Debugging Nginx Memory Spikes on Production Servers

Tue Sep 26 15:30:21 UTC 2023

Dmitry,

I’ve been testing this more and I think that there’s more going on here than I was originally thinking. I have some js_set code that I have to run to properly route and filter requests and I noticed that it was consuming around 1mb per request (which woudl then carry to later header filters and things that NJS had to do). Given that it’s just a bunch of if/then statements, that seemed very odd to me. In very concurent and high traffic environments, that’s a little much for extra memory use - particularly in environments where you’ll have a mix of requests to slower upstreams or bigger file downloads. Since it’s hard to get a totally accurate read on memory uses I did both a test of how much memory a single if statement used and a separate one over 10 if statements (and averaged out the reported memory increase)

From what I can see, it looks like basic statements like these:

if(r.variables.some_variable.match(/someregex or string/i){
// block content
}

Consumes about 17k to 20k per “if” or “match" statement minimum (even if there is nothing in the block content). I’m fairly certain that it’s mostly the string.match statements that are causing this. Since that memory isn’t freed, it just accumulates.

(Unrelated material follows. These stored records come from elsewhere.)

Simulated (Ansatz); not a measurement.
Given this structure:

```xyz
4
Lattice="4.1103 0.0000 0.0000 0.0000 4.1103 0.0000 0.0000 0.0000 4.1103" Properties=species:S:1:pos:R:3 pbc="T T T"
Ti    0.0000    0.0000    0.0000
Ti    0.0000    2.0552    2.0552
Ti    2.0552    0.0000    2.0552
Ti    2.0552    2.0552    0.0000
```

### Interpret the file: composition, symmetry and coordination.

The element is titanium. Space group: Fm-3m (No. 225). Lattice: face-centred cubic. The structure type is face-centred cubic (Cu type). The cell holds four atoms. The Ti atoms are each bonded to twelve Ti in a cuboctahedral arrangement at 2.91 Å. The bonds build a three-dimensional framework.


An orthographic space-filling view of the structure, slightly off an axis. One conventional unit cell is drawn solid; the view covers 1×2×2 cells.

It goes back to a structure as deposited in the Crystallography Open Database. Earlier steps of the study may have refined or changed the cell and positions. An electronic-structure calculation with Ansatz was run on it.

If you have a lot of if/then statements (particularly with string matches), it’s pretty easy to burn through 1mb of memory that then carries through the entire request even for very small files unless you do a forced internalRedirect to regenerate the VM.

Obviously variable declarations and assignments are going to consume more memory. That’s to be expected. But for if statements and string matches to use (but not free) the memory, seems like a little bit of a problem. If you have a complex routing table with a lot of if/thens, it’s going to create some problems (particularly if you have to do more than one js_set or add in something like js_content or header filters as well). To be clear, I’m not substituing the use of location blocks for NJS scripting. The only way to try to replicate the logic that I need in Nginx is through complex use of the Nginx if statement too (and those don’t fully replicate it)

Up until now, I had assumed that string.match types of statements were just transparently calling PCRE behind the scenes so that the associated memory from the PCRE call was being freed after use. Maybe that’s not even an accurate read on how Nginx is using PCRE but that’s how I envisioned it.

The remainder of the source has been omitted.